The primary aim of meditation is to go beyond the narrow confines of our ordinary self and experience the immensity of life’s possibilities. We aim to free ourself from the tenacious grip of individualism and to awaken to our full humanity.
Individualism, with its accompanying habitual and limiting patterns of perception, afflictive and disturbing emotions, imprisons us in a narrow and contracted life. Our personal psychology, chained to the past, traps us in tenacious conditioning, denying us access to our essential humanity and its full possibilities.
We are born as humans, not as individuals. We are born without distinctive names, personalities, patterns of thought and action. That is all acquired, learned. It is who we become, not who we truly are. And try as we do, utilizing an endless array of self-development strategies the personal self - including the improved version - cannot bring us to an authentic and natural serenity, freedom, wholeness, and compassion that paradoxically is already and always available as our fundamental humanity. We know there is more to life than what appears on the surface. We know this by heart.
Our choice is simple. Either we live a lifetime cultivating the illusion that we are merely this limited individual self - filled with self-doubt, anxiety, fear, and narrowness of thought and action – or we awaken to the resilient eternal truth that there is more to life than our ordinary self can imagine. That knowing provokes us, if fortunate, to go beyond to another dimension, to our natural self, to our humanity. The mantra of the ancient Buddhist Heart Sutra reminds us over and over:
Gate, Gate, Paragate, Parasaṃgate, Bodhi Svaha
(Gone, Gone, Gone Utterly Beyond, Gone to the other Shore, Oh What an Awakening)
That “other” shore is our shore. The “otherness,” which lies beyond our recalcitrant individualism is our home, our true nature, our human being. Here we find our authentic and grace-giving self, which is seamlessly interwoven with serenity, joy, wisdom, love, and freedom. Beyond our fabricated man-made personal “I” lies the heart center of our life.
In the western tradition The Oracle of Delphi conveys it as such:
Once you have touched it
There is no division:
No tearing your heart away
For it knows no separation.
How do we re-experience, sustain, and live our true and full humanity? How do we bring this “otherness” into daily life? First, we are told, become aware of your tenacious conditioning – your narrow habits of perception, learned reactivity, biased judgements, and interpretations, and then let go of this false learning. Do not feed these ghosts of times past with your attention.
We are then asked to give up the clinging attachment to our constantly shifting identities and mental chatter. And finally, we open our mind and heart to a clear and expansive awareness, allowing the vitality of our essential truth, freedom, and “otherness” to be known.
Is that difficult? Consider the words of Anais Nin:
And the day came
When the risk to remain tight in a bud
Was more painful than the risk it took to blossom.

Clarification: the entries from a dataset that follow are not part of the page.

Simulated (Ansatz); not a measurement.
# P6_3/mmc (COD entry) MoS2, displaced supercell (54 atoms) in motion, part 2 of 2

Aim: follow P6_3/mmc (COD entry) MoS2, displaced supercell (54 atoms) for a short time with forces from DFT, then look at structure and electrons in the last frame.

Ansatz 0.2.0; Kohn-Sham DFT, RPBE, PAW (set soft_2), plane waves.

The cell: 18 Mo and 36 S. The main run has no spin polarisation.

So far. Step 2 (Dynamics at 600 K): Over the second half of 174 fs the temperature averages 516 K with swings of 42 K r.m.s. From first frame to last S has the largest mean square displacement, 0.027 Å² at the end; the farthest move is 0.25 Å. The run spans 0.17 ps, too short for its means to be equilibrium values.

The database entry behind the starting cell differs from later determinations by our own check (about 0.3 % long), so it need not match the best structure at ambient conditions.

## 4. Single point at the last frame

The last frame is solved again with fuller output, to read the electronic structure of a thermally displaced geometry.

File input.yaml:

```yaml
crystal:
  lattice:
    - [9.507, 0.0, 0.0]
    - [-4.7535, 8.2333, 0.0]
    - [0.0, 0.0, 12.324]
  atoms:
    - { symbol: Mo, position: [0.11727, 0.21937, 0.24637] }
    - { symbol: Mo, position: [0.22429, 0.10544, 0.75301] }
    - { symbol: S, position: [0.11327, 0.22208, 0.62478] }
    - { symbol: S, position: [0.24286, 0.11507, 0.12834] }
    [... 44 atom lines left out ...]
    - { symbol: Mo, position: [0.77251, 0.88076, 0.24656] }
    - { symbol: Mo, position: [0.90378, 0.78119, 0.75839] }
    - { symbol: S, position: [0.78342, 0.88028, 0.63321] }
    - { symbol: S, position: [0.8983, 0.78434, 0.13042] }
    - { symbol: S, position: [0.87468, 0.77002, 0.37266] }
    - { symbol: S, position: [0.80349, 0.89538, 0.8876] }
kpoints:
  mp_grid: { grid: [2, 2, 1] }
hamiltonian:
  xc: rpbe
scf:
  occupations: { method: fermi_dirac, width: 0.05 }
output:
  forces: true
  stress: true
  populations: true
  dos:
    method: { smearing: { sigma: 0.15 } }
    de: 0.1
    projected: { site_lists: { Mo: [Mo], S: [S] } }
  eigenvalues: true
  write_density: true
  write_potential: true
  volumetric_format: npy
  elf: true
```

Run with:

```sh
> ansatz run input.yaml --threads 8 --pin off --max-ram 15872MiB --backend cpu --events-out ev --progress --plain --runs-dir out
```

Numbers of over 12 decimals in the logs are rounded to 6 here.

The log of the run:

We have all tasted fleeting moments of this experience – an immersion in nature, selfless intimacy, uplifting art, beauty, music, dance, meditation, and so on. Each of these moments shares a similar dissolution of our personal self. For a precious moment we forget who we have become and experience who we have always been.
Rarely does one understand or recognize the significance of these moments. It is essential not to take them as mere fleeting pleasures, serendipitous moments to grasp onto, possess, conceptualize, or merely relax into. These fleeting glimpses are intimations of the “other,” of your natural self. When you drop into these moments stop, rest with awareness of this experience of flow and “otherness,” sense it, feel it, know it, and trust it as your essence.
We acknowledge the inner dialogue of our personal self that wants to pull us back to the old ways. “It is not possible to live from this space of beingness and presence.” “It is just a passing moment.” “Get back down to earth.” That’s your old voice, which is unwilling to surrender its authority to that which is greater. So, we may need some mentoring, approaches, and practices that will slowly create accessibility, trust, and stability of our natural self.
We begin by cleaning up our psychological room. We become aware of our conditioning, our patterns, our reactivity, our afflictive emotions, and our ego-centricity, and progressively act from kindness, discernment, virtue, and stillness. Cleaning up your “room” will not take you to the “other,” but it will allow more of an opportunity to live with inner stillness, less conditioning, greater peace, and heart. And this ground will progressively open the possibility that moments of otherness will spontaneously appear and in time coalesce into a more sustained experience.
We explore this more intensively in formal meditation and progressively integrate it into daily life. We remember the precious glimpses, drop into them for moments here and there, bring clear awareness to the present moment experience, cultivate what supports your essential self, and finally - open your heart. Fallbacks will occur, but just get up, dust yourself off, and continue. Measure your achievements not by the duration of your touch into the deeper self, but rather by how your practices transform your life over time.
Slowly, or perhaps quite quickly, a time will surely come when what you have become as an ego self will fade in importance and you will have gone beyond, far beyond, to the other shore, to an awakening which is irreversible.